Monday, April 18, 2011

Foreclosure Predictors

I picked up a new client a couple weeks ago.  I met him when I repaired a couple holes in his girlfriend's house. He was impressed and asked what I did besides drywall. I told him I do handyman stuff and painting too.  Turns out he fixes up bank repo's to put back on the market. Usually they are pretty trashed.  

He said, "I have a house to paint inside and out. I have 2,800.00 in it. If you want to do it you can have it, otherwise I have a Mexican that will do it for me at that price." The price was less than half of what I usually do painting for. I thought about it for half a second.

I said, "Me llamo Esteban."

So now I'm on my second house for him.  I'm working for less than half of what I usually work for but I have over three times the amount of work I've had in the last two years, so I guess it works out.

The first house I painted last week had a powder blue room, a pink room, a room with bright red, canary yellow, lime green and shocking blue walls. The house I'm painting now has... hmmm, a periwinkle room, a Pepto-Bismol pink room and the master bedroom is powder blue. I'm beginning to think I see a pattern developing. I should market my idea to mortgage companies:  Show people a color swatch and see what they pick for house colors. It is a better predictor of foreclosure than perhaps even income.

As much as I love the bedroom colors, the thing I love most about the house I'm repainting now is the living room.  The thing I'm not crazy about is the blood splatters ten feet up on the master bedroom walls.  I don't even want to know. I'm thinking it might have something to do with illicit drug use.  But it makes sense.  After all, I think it would take conciousness altering substances for someone to do what you see when you walk in the front door. 
Isn't there a 911 Designer Police phone number you can call? 

"OK, ma'am.... Put down the sponge, raise your hands above your head and slowly step away from the paint bucket and no one will get hurt...." 

Even though I'm not getting paid a lot there is a rewarding sense about this job.  Even though I am missing most or all of Holy Week to get this job turned over in time, I feel like I am contributing to the spiritual well being of humanity by covering this up. 

Thursday, April 14, 2011

Orthograph #129 - Lenten Disasters


I thought about letting this stand alone, but as my 12th anniversary of becoming Orthodox looms in a few days I figured I'd add some personal annotation.

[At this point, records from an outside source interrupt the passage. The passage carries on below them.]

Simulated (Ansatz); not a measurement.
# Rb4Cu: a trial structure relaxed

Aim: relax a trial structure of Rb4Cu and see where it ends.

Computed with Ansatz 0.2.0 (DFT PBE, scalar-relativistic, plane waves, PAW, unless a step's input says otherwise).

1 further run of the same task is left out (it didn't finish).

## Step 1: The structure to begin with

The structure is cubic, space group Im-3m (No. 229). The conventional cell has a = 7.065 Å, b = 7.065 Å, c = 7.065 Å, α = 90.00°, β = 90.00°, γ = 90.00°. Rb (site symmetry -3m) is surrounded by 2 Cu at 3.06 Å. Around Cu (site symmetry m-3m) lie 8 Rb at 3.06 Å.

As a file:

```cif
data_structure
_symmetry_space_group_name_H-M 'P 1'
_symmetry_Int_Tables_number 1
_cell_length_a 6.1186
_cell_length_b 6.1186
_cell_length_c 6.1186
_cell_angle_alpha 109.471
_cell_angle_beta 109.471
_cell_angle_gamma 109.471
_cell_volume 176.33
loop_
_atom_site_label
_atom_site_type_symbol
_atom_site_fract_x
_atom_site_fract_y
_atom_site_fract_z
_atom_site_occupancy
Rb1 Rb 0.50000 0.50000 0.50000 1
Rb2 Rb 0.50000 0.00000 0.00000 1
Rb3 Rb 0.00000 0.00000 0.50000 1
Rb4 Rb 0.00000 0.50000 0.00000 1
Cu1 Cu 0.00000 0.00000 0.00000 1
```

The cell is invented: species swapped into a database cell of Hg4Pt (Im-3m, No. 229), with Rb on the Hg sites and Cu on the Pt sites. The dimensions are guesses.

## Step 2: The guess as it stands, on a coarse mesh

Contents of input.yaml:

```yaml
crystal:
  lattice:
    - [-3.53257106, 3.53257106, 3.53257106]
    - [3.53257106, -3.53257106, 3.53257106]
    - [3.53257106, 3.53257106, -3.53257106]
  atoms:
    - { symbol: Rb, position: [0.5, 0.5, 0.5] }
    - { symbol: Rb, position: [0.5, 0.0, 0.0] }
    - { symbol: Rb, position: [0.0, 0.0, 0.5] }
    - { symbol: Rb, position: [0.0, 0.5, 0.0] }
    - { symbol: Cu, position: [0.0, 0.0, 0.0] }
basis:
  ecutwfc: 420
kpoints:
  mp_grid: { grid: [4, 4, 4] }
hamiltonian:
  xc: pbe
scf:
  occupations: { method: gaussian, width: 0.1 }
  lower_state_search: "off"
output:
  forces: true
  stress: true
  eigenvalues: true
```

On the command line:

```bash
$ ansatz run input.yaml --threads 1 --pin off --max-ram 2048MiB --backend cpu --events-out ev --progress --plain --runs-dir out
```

My first Lents were "successful" because I thought they were. I encountered the disciplines of the Church and I kept the fasts and attended the services relatively strictly. Of course I was tempted and "failed" in some ways and in good conscience and zealous humility I acknowledged my weakness and confronted my humanity. But Lent was a new toy. Or, in construction terms, a new tool. When I first got my unbelievably heavy 12" compound slider miter saw I gleefully hauled it everywhere.

After a dozen years, Lent has become less a "new toy" or a new tool and more of a "real job". Now when I have a job that REQUIRES my 12" saw, I reluctantly carry it from the shed to the truck and do the set up on the job site. But I need it to do the job well. Lent has become much the same thing. I love Lent, but it is also a heavy tool that I'd rather avoid using if possible.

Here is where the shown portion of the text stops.